Since I am far from being a specialist and have no personal experience with this, this is more a comment than an actual answer but it's way too long for the comment box. Until someone else posts something better, I thought it could be useful…

My understanding is that you are not necessarily a resident for a whole tax year. You can be a resident starting on a given date or up to a given date, with different consequences depending on the country and just like with the earlier question about moving to France, it would seem to make the problem disappear.

Importantly, the six month/most of the time test is only a way to define who is a resident and who is not but if you do happen to stay in a country for long enough, you can be deemed a resident from the day you moved to the country, not for the past or coming tax year and not from the day you went over the six month limit (it's certainly the case in France, but I would think other countries have similar rules).

To see how it works out in your case, you would first look at the UK's definition of residence and at the French definition of residence and determine whether you are a resident on any given date during the year.

If by any chance, the difference in tax years or any other rule make you a resident in both countries for (long) parts of the year, the treaty should kick in.

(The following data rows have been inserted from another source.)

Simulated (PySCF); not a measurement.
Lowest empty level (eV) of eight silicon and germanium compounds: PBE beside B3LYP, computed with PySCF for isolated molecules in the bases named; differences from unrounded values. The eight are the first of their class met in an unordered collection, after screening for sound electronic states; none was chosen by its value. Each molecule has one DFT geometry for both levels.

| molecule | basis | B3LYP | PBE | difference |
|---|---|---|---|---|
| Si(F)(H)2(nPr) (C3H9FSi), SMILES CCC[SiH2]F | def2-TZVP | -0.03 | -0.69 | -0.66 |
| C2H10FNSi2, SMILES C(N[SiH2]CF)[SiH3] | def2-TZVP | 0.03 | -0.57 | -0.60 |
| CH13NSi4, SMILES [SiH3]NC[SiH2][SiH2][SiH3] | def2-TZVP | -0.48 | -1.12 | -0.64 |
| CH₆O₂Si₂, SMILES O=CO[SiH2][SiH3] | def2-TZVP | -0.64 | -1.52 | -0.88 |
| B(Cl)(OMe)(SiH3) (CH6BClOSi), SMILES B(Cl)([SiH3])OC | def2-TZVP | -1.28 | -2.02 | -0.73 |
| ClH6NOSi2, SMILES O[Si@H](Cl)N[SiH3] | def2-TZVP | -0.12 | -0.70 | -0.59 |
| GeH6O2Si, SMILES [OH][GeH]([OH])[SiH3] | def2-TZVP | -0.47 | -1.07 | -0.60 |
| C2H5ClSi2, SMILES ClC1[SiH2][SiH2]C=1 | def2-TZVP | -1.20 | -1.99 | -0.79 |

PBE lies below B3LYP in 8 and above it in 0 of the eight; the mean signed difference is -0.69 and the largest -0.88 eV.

For the purposes of this Convention, the term “resident of a Contracting State” means any person who, under the laws of that State, is liable to tax therein […]

Where by reason of the provisions of paragraph 1 an individual is a resident of both Contracting States, then his status shall be determined in accordance with the following rules: […]

Nowhere does it say that it applies to a tax year or something like that. Based on this interpretation, if, on any given day during the year, you happen to be a resident in both countries, then the tie-breaker rules should apply. And if everything else fails, the same article provides that

if he is a national of both Contracting States or of neither of them, the competent authorities of the States shall settle the question by mutual agreement.

So it seems you could approach both tax offices with the question since, under the terms of the treaty, they should in any case ensure that you are not considered a resident of both countries for tax purposes.